I am getting an intermittent intake air leak. (getting lean codes, fuel trims out of range, sometimes cyl misfires.)
It all seems to be coming back to maybe an intake air leak. I can never feel roughness-- cant tell if there is any power loss on the road--
(cause this is my first BMW)
I tried taking carb cleaner and straying around the rubber intake boot- and arround the little bellowed offchute- and somewhat arround
the hose going to the dipstick and also around the brake booster hose. Did not hear any change in RPM while doing that. Where else do I look
to spray carb cleaner ? Do I need to take the plastic engine top cover off and try to spray the intake manifold gaskets ? (if I can see them...)
Planning on ordering the rubber boots new on monday.
Any hints where to look.
It is running pretty well otherwise..........
Thanks ahead of time for your thoughts .......
Tim
I've never found carb cleaner to be very effective in tracking down a vacuum leak--I use starting fluid; use it judiciously though, it's very flammable.

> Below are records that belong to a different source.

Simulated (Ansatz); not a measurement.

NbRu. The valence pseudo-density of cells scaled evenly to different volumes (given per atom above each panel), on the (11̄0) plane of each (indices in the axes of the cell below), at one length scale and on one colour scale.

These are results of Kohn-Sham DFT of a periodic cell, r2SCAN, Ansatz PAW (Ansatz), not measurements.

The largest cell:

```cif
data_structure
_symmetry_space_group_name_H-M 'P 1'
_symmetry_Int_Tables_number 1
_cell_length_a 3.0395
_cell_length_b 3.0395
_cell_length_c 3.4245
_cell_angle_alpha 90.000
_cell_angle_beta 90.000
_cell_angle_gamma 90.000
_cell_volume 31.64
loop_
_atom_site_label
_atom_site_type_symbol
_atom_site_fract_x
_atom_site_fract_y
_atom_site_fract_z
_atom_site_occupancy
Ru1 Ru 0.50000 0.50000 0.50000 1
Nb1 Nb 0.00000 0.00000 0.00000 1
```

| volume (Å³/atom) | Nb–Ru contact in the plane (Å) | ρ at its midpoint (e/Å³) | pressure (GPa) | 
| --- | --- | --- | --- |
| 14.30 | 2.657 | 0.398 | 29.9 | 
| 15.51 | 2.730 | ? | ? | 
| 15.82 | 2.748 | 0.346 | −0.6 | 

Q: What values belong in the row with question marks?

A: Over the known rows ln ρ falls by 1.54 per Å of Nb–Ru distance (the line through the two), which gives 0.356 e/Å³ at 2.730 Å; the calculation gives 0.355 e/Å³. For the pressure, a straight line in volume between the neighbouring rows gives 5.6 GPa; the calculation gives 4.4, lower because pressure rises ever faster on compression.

Carb or Brake clean do work. But not like the old days where it takes a garbonza air leak to make you notice something is wrong. Teh leak will be small. When combined with the self-correcting maxture and idle speed controls, you will never here an RPM change.
Plug in your scanner routed so you can see it under the hood. Set it so you can easily see both STFT; Short Term Fuel Trims, for bank 1 an bank 2. The trims should be positive, likely upwards of 10. Lightly and fainily spritz each suspected area, watching for the trims to jump way down... maybe into the negatives. Intake boot, manifold gaskets (never seen them fail) and Valve cover gaskets, both outside and down in the plug wells.
Last edited by rf900rkw; 10-23-2017 at 08:09 AM.
/.randy
If your certain there are no air leaks then turn your attention to the Maf, cleaning it with electronic cleaner spray is worth a try but won't do anything if its on its way out. I searched high and low for air leaks eventually changing the Maf for an oem Bosch or Siemens make cured my running problems. Bad Mafs do not always set a code its more likely that sensors further downstream will set codes as the fueling is out due to a bad maf not reporting the airflow correctly.
Oh, forgot. M52TU has three vacuum posts on the back of the manifold, two of them capped. The caps rot and fall off.
/.randy
Another trick I did was I put a cylindrical container into the intake boot in place of the MAF, put my air compressor onto a vacuum port, and ran very low psi pressure into the intake system while spraying soapy water everywhere. I would loosen the oil fill cap to let off pressure. It's like a smoke machine, but probably not very good to pressurizeq vacuum system like that. I had to improvise when the transistor blew on my power supply again.